Flexible material puts full-color e-paper on display

Posted by in category: mobile phones

E-ink displays may be easier on the eyes and less power-hungry than backlit LCDs used in most tablets and phones, but in the color department they’re still playing catch-up. However, this could change thanks to a new type of material developed at Chalmers University of Technology that is flexible, ultrathin and can produce the full color range of an LED-backlit LCD, but requires ten times less energy than a Kindle’s e-ink display.

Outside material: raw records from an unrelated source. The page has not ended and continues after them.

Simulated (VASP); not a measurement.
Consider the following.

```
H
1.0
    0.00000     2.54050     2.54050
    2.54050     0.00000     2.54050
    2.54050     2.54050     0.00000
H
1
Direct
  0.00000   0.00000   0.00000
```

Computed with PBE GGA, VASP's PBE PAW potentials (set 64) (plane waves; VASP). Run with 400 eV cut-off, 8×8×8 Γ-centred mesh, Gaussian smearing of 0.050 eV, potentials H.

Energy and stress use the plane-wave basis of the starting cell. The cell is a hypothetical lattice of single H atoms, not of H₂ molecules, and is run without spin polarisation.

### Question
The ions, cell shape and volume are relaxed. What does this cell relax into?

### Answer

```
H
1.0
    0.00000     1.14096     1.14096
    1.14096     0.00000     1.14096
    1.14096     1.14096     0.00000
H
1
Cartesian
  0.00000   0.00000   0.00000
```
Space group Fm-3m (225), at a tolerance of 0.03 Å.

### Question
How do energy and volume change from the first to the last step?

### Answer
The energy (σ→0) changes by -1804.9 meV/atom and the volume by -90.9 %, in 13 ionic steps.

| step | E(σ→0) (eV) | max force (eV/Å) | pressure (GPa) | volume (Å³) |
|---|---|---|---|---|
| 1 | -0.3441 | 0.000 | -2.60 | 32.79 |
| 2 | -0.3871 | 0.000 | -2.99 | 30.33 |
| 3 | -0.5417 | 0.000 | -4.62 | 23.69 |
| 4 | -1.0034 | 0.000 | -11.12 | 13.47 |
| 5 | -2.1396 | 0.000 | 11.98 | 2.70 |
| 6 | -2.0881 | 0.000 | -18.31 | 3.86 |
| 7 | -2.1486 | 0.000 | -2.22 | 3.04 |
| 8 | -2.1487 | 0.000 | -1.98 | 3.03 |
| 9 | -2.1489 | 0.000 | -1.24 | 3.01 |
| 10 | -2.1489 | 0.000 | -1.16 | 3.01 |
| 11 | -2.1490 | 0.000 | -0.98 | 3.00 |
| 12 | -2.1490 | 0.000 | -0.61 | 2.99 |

Like a conventional e-reader screen, the material functions as a reflective display, so instead of being backlit like an LCD, the surface reflects the external light that hits it. Electrically conductive polymers covering the surface change how that light is absorbed and reflected, which allows it to recreate high resolution images and text. The end result is a material that’s less than one micron thick, flexible and extremely energy efficient.

“The ‘paper’ is similar to the Kindle tablet,” says Andreas Dahlin, lead author of the study. “It isn’t lit up like a standard display, but rather reflects the external light which illuminates it. Therefore it works very well where there is bright light, such as out in the sun, in contrast to standard LED displays that work best in darkness. At the same time it needs only a tenth of the energy that a Kindle tablet uses, which itself uses much less energy than a tablet LED display.”